Early analysis of Opportunity Zone program finds little to no support for residential employment, earnings increases
Early analysis of Opportunity Zone program finds little to no support for residential employment, earnings increases
- March 22, 2021
- Study by UCI economists is published online at the National Bureau of Economic Research
With Tax Day around the corner, a new study by University of California, Irvine economists finds the Opportunity Zone program – a tax incentive for businesses to invest in and uplift economically distressed communities - has had low to no positive effects on employment, earnings, or poverty of the residents the program was designed to help.
The report, published as a working paper by the National Bureau of Economic Research, is one of the first to look at program impact on residents, rather than businesses, workers, or property values, says co-author Matthew Freedman, UCI economics professor.
“To the extent that a major motivation for the Opportunity Zone program was improving outcomes for residents of distressed communities – as evidenced by the criteria for designating Opportunity Zones based largely on the economic circumstances of residents – the impacts of the program on residents is of paramount importance,” he says. “We know from past work on place-based policies that even those programs that are effective at creating jobs may not deliver benefits to residents of targeted places, and that appears to be the case here.”
Co-authors include Shantanu Khanna, economics doctoral candidate, and David Neumark, economics Distinguished Professor.
Created as part of the Tax Cuts and Jobs Act of 2017, the Opportunity Zone program is directed at real estate and business investors whose injections of investment capital are supposed to spur economic development within low-income neighborhoods. In return, the investors receive substantial tax benefits. By 2018, Opportunity Zones were designated in all 50 states, the District of Columbia, and U.S. territories.
Using restricted-access data from the American Community Survey analyzed at UCI’s on-campus Federal Statistical Research Data Center, the researchers ran a statistical analysis at a granular neighborhood level to determine if, absent any upward trends already in progress, residential employment, earnings, and poverty improved after being designated an Opportunity Zone.
“Our research design and access to micro-level data via the Federal Statistical Research Data Center allowed us to dive deeply into tract-level impacts Opportunity Zones have on the residents who live within their boundaries,” says Khanna.

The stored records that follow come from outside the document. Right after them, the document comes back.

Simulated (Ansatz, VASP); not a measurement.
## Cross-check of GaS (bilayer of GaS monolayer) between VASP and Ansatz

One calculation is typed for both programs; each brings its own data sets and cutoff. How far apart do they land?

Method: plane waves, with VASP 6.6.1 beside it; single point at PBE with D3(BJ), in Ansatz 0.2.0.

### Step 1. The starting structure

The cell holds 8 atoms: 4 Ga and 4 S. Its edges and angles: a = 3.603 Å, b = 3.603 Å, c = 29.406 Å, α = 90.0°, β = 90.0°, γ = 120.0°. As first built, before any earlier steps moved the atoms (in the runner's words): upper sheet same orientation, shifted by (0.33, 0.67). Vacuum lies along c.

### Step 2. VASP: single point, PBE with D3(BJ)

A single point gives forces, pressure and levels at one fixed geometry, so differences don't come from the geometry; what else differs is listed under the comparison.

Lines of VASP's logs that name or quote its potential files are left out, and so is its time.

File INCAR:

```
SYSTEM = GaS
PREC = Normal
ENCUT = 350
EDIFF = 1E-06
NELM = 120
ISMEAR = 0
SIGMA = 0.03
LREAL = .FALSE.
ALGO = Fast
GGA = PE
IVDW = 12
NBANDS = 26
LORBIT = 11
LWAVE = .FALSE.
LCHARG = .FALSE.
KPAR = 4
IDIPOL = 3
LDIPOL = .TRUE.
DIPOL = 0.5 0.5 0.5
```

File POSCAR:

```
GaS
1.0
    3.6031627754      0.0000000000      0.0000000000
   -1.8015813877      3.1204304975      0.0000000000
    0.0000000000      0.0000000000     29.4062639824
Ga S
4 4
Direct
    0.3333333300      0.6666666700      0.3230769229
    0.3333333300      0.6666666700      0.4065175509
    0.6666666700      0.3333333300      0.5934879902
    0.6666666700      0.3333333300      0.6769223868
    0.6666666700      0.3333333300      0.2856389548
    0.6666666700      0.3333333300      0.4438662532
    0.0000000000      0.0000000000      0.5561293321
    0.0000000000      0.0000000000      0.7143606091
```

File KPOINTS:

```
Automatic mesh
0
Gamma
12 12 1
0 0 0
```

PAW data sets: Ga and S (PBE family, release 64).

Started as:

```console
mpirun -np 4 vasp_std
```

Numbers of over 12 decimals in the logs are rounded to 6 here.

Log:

When outcomes in Opportunity Zones were compared with those in similar tracts that were eligible for but not given the tax program designation, the researchers found no statistically significant improvement in any of the measured areas.
“There is a lack of clear evidence that the most prominent place-based policy – enterprise zones – have created jobs and raised incomes for the least-advantaged people in neighborhoods with high concentrations of low-income residents,” says Neumark, whose work in this area has changed government policy on place-based programs. “Opportunity Zones appear to be no different.”
The full report is available online at https://www.nber.org/papers/w28573.
-Heather Ashbach, UCI Social Sciences. Photo via Margarita-Young/iStock.
Share on:
Related News Items
- Disney settles suit over women's pay for $43 million
- Proposition 32 was just rejected. In blue California, why did the minimum-wage boost fail?
- What do economists, local businesses think about Proposition 32, a minimum wage hike?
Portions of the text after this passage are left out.